A free Chrome VPN extension with over 100,000 installs has been exposed by Koi Security for secretly spying on users, underscoring why open-source, community-audited tools are vital for privacy.

A free Chrome VPN extension with over 100,000 installs has been exposed as spyware, secretly capturing users’ browsing activity and uploading it. Researchers at Koi Security revealed that the add-on, marketed as a VPN, was in fact a voyeuristic surveillance tool.

The malicious behaviour emerged gradually. In April 2025, the extension requested <all_urls> access. By June, it had gained scripting permissions. In July, it escalated to capturing screenshots, collecting device and location data, and encrypting uploads to conceal exfiltration. Its mechanism involved injecting scripts into websites, waiting 1.1 seconds for full page load, and then using Chrome’s privileged API to grab screenshots of sensitive content ranging from banking details to private messages.

To mask its intent, the developer promoted an ‘AI Threat Detector’ feature that purportedly analysed pages for phishing by uploading screenshots. The extension’s privacy policy admitted to this practice, but described it as a security measure. Despite exposure, the extension remains live on the Chrome Web Store, still carrying Google’s ‘Featured’ badge. The developer initially claimed screenshots were limited to “suspicious” sites but stopped responding when pressed further.

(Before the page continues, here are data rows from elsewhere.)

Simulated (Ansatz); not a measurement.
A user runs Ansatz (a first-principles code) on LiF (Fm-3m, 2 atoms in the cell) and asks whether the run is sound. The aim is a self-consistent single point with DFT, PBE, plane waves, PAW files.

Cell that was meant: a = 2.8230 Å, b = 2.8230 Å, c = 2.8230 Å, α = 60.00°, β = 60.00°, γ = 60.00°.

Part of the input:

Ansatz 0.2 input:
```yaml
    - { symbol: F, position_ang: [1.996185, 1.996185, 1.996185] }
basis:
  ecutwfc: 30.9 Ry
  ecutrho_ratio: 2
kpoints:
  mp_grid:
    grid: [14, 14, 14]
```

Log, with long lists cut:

The case raises broader concerns about Chrome Web Store checks, which failed to catch the repeated permission escalations. It also highlights the risks of proprietary, closed-source browser extensions, where opaque code and permission creep leave users unable to verify what software is doing.

Had the extension been open source, independent auditors could have flagged the malicious code long before 100,000 users were compromised. The scandal underscores the importance of transparent, community-audited, open source tools in sensitive domains like VPNs, browsers, and privacy tech. The old warning still applies: when security tools are free and closed, the user may be the product.